Having just beaten the game, here's my quick take.
Everything gameplay related in NWN2 is awful. The camera is awful and makes exploring a drag, a feeling furthered by the frequent loading delays. NPCs and enemies are idiotic, and controlling your party is a huge pain in the ass. Characters lag behind, rush ahead, and generally do whatever they can to screw things up. There's too much loot, and without a lot of knowledge of AD&D rules it can be difficult to figure out what's good or not. Collecting items takes too long, but if you suffer at all from the normal level of gamer compulsion, you won't be able to stop. The crafting is just a lame waste of time that makes the game easier for players who don't need it to be any easier. Inventory management is a bitch. You have too much gold for all but the most expensive items to matter, and in any event you never need them. Combat is easy but requires some micromanagement and is so epileptically sparkly that, unlike PS:T, you can't just sit and enjoy the show.
Graphics are theoretically decent, but are often ruined by the shoddy camera and other glitches. Most cutscenes will have the camera facing the wrong direction or a companion standing in its way, so dramatic speeches will usually be accompanied by a mephit flapping its wings and shaking its ass in your face. The ragdoll equipment means that your character will be wearing a poncy hat or a silly mask, that you'll seldom see your companion's faces for helmets, and--due to spell effects--when you do they'll often be blotchily textured stone. All this combines to undermine the character's depth--when you actually get to look at two characters conversing, the graphics provide a surprising benefit that is lacking in the usual mephit-ass radio play.

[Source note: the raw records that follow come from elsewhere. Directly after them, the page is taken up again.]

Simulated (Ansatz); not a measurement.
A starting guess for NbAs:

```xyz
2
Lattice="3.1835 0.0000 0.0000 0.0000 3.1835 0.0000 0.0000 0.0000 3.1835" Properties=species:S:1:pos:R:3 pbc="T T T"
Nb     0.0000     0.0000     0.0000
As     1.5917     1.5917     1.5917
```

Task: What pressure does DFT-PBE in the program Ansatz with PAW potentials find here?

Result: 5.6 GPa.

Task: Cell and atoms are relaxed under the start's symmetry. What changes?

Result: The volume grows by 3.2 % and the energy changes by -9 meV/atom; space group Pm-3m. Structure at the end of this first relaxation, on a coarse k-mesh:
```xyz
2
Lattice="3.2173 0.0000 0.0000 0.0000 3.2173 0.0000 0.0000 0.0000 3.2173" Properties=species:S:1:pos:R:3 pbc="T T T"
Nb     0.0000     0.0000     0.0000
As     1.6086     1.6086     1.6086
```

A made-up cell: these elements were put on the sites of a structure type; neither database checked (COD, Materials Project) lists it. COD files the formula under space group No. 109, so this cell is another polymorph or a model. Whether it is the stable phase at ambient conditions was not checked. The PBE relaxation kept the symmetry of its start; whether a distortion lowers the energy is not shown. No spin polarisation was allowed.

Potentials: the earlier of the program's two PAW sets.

All this combines to create an enormous series of impediments to what is one of the best series of RPG dialogues I've yet played. While I think PS:T has a better story (and MOTB is also largely derivative of PS:T), MOTB may actually be better at providing dialogues with interesting skill checks and meaningful consequences. The writing is stellar, the plot is strong, the characters are rich and interesting. Especially, though, the ways in which you can interact with people, the cleverly hidden options, are all wonderful. All this combines with really great voice acting that sells the characters very well.
It's a real shame that the game wasn't put together better. With a good camera and combat at KOTOR quality (which is to say, terrible but tolerable), without the loot whoring and load times, it probably would be tied with Fallout and PS:T for my favorite RPG ever. As it stands, it's a significant notch below those.
Bottom line, you should probably play.
I'm also going to go out on a crazy limb and suggest that you use a character editor to give yourself a pile of fat loot for all your party members and then just ignore the treasure along the way. But I'm sure people will get indignant at that suggestion. . . .
--EDIT--
As to whether to play NWN2 OC first, I don't know. I did, and it was really painful to get through (especially the first third), but the MOTB experience is noticeably better for having played through the OC. Characters from the first game have a role in the second, and the protagonist's arc spreads through both games in a meaningful way.